LOS ANGELES (Reuters) - O.J. Simpson's lawyers have asked he receive the minimum sentence of six years in prison for his October robbery and kidnapping conviction, calling a recommendation of 18 years "inappropriate and knee-jerk."
Simpson, famously cleared of double-murder charges in the "Trial of the Century" in the 1990s, was found guilty on October 3 in the armed robbery of a pair of memorabilia collectors at the Palace Station hotel and casino in Las Vegas.
The 61-year-old former football star and his co-defendant, Clarence "C.J." Stewart, are scheduled for sentencing on Friday and could face life in prison for their conspiracy, burglary, kidnapping, robbery and assault convictions.
"Simpson has never previously been convicted of a crime. Thus, he now stands before the court as a first-time offender," defense attorney Gabriel Grasso told the judge in court papers filed in advance of Friday's sentencing hearing.
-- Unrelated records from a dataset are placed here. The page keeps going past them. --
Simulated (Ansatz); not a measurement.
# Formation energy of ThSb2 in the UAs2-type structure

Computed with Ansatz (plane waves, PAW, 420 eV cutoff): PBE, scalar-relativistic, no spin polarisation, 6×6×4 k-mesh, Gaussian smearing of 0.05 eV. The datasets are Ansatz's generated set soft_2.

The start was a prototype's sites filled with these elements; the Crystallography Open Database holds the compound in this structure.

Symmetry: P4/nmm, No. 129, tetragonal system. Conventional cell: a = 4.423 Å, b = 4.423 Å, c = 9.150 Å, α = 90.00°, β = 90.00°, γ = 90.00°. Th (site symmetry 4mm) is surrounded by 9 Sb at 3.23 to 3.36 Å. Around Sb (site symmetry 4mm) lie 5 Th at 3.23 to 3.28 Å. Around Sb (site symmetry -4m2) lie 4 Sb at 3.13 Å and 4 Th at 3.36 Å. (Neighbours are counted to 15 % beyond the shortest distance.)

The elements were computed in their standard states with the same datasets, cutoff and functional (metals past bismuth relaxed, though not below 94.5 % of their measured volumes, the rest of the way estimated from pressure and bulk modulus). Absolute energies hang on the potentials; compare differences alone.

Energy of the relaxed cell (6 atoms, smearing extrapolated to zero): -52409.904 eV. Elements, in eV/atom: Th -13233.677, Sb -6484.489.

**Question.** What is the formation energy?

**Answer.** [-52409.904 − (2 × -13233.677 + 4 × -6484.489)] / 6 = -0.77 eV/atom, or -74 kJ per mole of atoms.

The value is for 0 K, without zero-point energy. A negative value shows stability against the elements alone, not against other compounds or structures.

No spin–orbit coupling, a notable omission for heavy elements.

Grasso called for Simpson to be given the minimum term of six years behind bars, adding, "Such a sentence would be a sufficient reflection of both the nature of the case as well as the first-time offender status of the defendant."
A report filed by the probation officials has not been made public, but according to the defense, it calls for Simpson and Stewart, 54, to be sentenced to 18 years behind bars.
Grasso called the report "invalid" because he said probation officials had not followed the usual rules, which he said require them to assign each defendant a score based on factors that include prior criminal history.
"The defense would further suggest that if a valid ... score were present within this report it would not support the completely inappropriate and knee-jerk recommendation," Grasso wrote in his brief.
Simpson's ex-wife Nicole Brown Simpson and her friend Ron Goldman were stabbed and slashed to death on June 12, 1994, and the popular former athlete known as "The Juice" was charged.
He was acquitted on October 3, 1995, at the end of a yearlong trial that was carried live on U.S. television and transfixed much of the world.
A civil court jury later found Simpson liable for the deaths and ordered him to pay $33.5 million in damages to the victims' families, a judgment that remains largely unpaid.